Comment by dima55

2 days ago

Lots. Because many upstream projects don't have their build system set up to work within a distribution (to get dependencies form the system and to install to standard places). All distros must patch things to get them to work.

Well, there are big differences in how aggressively things are patched. Arch Linux makes a point to strictly minimize patches and avoid them entirely whenever possible. That's a good thing, because otherwise, nonsense like the Xscreensaver situation ensues, where the original developers aggressively reject distro packages for mutilating their work and/or forcing old and buggy versions on unsuspecting users.

  • > nonsense like the Xscreensaver situation ensues, where the original developers aggressively reject distro packages

    I didn't know about this. Link?

  • Huh? I contribute to Debian; I don't aggressively patch anything. You can too.

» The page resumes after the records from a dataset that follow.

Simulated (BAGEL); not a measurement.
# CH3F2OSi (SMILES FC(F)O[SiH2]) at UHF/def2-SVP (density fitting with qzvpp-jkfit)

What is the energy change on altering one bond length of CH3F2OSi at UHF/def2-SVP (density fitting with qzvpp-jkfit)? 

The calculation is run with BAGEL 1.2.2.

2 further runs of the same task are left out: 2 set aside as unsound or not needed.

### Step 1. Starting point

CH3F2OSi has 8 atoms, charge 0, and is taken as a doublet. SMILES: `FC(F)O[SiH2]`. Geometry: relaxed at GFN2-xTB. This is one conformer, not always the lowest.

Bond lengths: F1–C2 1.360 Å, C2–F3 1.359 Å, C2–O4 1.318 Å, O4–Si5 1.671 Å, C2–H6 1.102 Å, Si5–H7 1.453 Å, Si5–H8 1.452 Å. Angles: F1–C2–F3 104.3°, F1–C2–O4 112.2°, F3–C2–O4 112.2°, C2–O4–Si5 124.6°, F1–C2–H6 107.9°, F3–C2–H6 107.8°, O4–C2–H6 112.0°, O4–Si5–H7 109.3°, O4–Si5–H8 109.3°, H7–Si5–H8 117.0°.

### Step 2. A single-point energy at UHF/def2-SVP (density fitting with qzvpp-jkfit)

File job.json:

    • It's "let's patch as little as possible" vs "let's enforce our rules with the smallest patch possible"

    • Well good for you. Then I suppose you don't speak for the Debian maintainers responsible for trainwrecks like this:

      https://research.swtch.com/openssl

      There seems to be a serious issue with Debian (and by extension, the tens of distros based on it) having no respect whatsoever for the developers of the software their OS is based on, which ends up hurting users the most. Not sure why they cannot just be respectful, but I am afraid they are shoveling Debian's grave, as people are abandoning stale and broken Debian-based distros in droves.